Common Core Influence Remains Strong Despite Political, Parental Pushback

Published December 16, 2017

CCSS is a set of national standards dictating what students should know at the end of each grade level.

“Of the states that opted in after the standards were introduced in 2010—45 plus the District of Columbia—only eight have moved to repeal the standards, largely due to political pressure from those who saw Common Core as infringing on local control, according to Abt Associates, a research and consulting firm,” AP reported in September 2017.

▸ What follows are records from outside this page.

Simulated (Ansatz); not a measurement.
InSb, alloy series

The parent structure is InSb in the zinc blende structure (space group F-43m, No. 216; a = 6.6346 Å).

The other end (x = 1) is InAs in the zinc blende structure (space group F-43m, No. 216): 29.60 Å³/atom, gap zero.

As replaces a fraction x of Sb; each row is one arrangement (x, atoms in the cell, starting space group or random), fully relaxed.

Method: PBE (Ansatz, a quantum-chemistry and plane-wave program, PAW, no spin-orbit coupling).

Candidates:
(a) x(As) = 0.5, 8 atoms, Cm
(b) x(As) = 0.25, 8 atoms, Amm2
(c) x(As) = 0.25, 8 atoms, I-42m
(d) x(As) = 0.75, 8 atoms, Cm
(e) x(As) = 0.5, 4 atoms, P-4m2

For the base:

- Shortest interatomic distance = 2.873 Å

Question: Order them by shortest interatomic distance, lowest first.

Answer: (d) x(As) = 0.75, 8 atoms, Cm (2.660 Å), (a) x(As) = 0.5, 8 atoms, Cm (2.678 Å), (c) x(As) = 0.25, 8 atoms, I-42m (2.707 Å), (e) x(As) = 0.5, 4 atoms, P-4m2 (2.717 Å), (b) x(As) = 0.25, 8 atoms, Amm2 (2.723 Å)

Though 29 of the original 46 adopter states have abandoned or revised the Common Core State Standards in response to political and parental pushback, the influence remains. From the first attempt to repeal and replace CCSS by Indiana in 2014 to the most recent attempt in New York, activists and analysts describe the replacement standards as little more than a simple rebrand of Common Core, allegations supported by research published earlier this year.

The Abt Associates study, released in January 2016, analyzed nine CCSS state revisions and concluded, “These nine states kept the standards mostly intact.”

‘Changing the Label’

Joy Pullmann, managing editor of The Federalist and author of The Education Invasion: How Common Core Fights Parents for Control of American Kids, says the changes have been largely cosmetic.

“The majority of states deliberately kept Common Core while changing the label so the frustrations of Common Core no longer have a convenient brand for people to attach to,” Pullmann said.

CCSS ‘Staying Power’

Mike Petrilli, president of the Thomas B. Fordham Institute and a Common Core supporter, described CCSS in the AP article as the recipe for a cake which “is still being baked.”

Pullmann says the reality is numerous CCSS ingredients actually prevent the Common Core recipe from being altered.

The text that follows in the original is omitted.